Annual Report: 2024
Bharat Nidhi Limited - 81st Annual Report Summary:
Corporate Information: Bharat Nidhi Limited's registered office is located at 3/8, 2nd Floor, Asaf Ali Road, New Delhi 110002. The directors are Mr. Bhagavatula Chintamani Rao, Mr. Bhagat Ram Goyal, Mr. Nityanand Singh, and Mr. Sunder Hemrajani. The Company Secretary is Ms. Amita Gola. HDFC Bank is the banker. A.K. Gutgutia & Co., Chartered Accountants, serves as the statutory auditor. Skyline Financial Services Private Limited is the Registrar and Share Transfer Agent.

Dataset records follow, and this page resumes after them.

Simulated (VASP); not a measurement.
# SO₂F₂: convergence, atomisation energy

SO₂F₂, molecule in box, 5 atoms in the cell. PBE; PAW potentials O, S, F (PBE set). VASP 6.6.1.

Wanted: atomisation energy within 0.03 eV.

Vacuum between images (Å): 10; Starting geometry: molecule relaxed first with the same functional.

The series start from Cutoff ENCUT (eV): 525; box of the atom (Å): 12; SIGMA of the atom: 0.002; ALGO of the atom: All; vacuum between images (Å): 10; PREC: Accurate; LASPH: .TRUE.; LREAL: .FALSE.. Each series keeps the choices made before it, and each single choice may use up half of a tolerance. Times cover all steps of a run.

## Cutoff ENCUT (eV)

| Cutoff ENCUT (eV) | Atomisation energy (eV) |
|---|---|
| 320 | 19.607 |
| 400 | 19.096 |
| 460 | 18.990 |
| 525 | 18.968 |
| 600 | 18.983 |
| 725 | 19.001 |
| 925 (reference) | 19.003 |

Notice of 81st Annual General Meeting (AGM): The 81st AGM will be held on Monday, September 30, 2024, at 3:00 P.M. via video conferencing. Ordinary business includes receiving and adopting the audited financial statements for the year ended March 31, 2024, declaring dividends, and appointing a director in place of Mr. Bhagat Ram Goyal, who is retiring and eligible for reappointment. A special business item is the appointment of Mr. Sunder Hemrajani as a Non-Executive Director, liable to retire by rotation.
AGM & E-Voting Notes: The AGM will be conducted via video conferencing, in compliance with MCA circulars, with the registered office as the deemed venue. Remote e-voting will be available to members through CDSL, from September 27, 2024 (9:00 a.m. IST) to September 29, 2024 (5:00 p.m. IST). Members holding shares as of the cut-off date (September 23, 2024) can vote remotely. The Scrutinizer appointed is Mr. Mohit Bansal. The results will be on the CDSL website. The Register of Members and Share Transfer Register will be closed from September 24, 2024, to September 30, 2024 for dividend payment purposes.
Dividend Payment: Dividends for the year ended March 31, 2024, if approved, will be paid to shareholders whose names appear on the Register of Members as of September 23, 2024. Dividend income is taxable, and the company will deduct tax at source. No tax will be deducted if the total dividend received during FY 2024-25 does not exceed Rs. 5000 for resident individual shareholders. Those who do not have PAN or haven't registered their PAN will have tax deducted @ 20%.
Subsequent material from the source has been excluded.